Indonesia rejects UN call to repeal blasphemy law

Rights group accuses govt of putting religious minorities at greater risk by trying to widen its scope
Indonesia rejects UN call to repeal blasphemy law

Indonesian supporters of former Jakarta governor Basuki Tjahaja Purnama, also know as Ahok, push a gate at Cipinang Prison where he was imprisoned in Jakarta on May 9, 2017. The former Christian governor was jailed for two years after being found guilty of blasphemy, in a shock decision that has stoked concerns over rising religious intolerance in the world's most populous Muslim-majority nation. (Photo by Adek Berry/AFP)


Indonesia
September 27, 2017
Indonesia has rejected recommendations by United Nations member states that it "introduce legislation to repeal the blasphemy law," which is bad news for beleaguered religious minorities, Human Rights Watch said Sept 25.

During the U.N’s recent periodic review of its rights record, Indonesia also rejected a recommendation it amend or revoke laws that limit the right to freedom of thought, conscience and religion in the country.

"These laws, and the blasphemy law in particular, have frequently been used to prosecute and imprison members of religious minorities," Andreas Harsono, Indonesia researcher at Human Rights watch said.

Recent victims include three former leaders of the Gafatar religious community, prosecuted for blasphemy following a forced eviction of more than 7,000 Gafatar members from their farms on Kalimantan Island last year.

Another was the Christian former Jakarta Governor, Basuki "Ahok" Purnama, sentenced to two years in prison in May.
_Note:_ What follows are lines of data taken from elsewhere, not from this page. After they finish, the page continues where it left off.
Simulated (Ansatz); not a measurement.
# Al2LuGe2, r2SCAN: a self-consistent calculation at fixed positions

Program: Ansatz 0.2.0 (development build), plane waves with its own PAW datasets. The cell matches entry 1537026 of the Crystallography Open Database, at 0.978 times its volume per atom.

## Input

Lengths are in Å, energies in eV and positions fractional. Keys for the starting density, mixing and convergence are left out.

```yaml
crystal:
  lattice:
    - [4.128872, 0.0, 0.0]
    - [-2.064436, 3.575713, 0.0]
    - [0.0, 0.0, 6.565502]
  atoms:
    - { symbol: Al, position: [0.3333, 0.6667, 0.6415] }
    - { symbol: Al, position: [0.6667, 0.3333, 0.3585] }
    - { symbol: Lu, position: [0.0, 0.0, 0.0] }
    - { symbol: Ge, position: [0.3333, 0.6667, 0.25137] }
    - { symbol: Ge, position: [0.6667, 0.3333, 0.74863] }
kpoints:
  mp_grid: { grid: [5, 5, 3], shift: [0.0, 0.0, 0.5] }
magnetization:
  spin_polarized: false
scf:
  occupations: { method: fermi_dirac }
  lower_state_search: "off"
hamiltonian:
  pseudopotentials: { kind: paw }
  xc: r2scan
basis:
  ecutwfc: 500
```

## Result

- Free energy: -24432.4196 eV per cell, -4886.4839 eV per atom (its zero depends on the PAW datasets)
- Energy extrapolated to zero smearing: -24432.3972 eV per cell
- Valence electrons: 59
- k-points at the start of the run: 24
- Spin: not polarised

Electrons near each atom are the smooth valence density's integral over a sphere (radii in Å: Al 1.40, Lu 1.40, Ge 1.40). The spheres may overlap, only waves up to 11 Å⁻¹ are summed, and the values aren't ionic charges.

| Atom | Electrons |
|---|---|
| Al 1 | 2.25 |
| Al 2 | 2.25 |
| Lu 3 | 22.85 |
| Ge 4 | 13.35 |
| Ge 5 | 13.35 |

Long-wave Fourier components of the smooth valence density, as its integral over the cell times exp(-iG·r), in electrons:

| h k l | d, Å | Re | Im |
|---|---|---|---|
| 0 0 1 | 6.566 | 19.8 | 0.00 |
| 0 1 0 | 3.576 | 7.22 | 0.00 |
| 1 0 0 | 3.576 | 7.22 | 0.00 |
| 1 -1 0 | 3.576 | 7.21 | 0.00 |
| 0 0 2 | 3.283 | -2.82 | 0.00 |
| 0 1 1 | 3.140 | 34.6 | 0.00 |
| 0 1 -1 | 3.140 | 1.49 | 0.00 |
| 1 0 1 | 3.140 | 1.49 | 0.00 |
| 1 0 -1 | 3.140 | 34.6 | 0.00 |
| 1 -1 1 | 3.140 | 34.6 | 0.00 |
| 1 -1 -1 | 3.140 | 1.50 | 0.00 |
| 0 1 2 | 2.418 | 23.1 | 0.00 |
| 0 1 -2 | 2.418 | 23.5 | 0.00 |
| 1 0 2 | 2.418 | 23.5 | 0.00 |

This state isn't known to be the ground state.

Not satisfied with just ignoring U.N. calls to scrap the blasphemy law, Indonesia’s Religious Affairs Ministry wants to expand its scope through a Religious Rights Protection bill, according to Harsono.

"By rejecting pleas from U.N. member states to abolish the blasphemy law, the Indonesian government is telling the world that it will continue to pander to bigotry and discrimination at the expense of the rights of religious minorities," he said.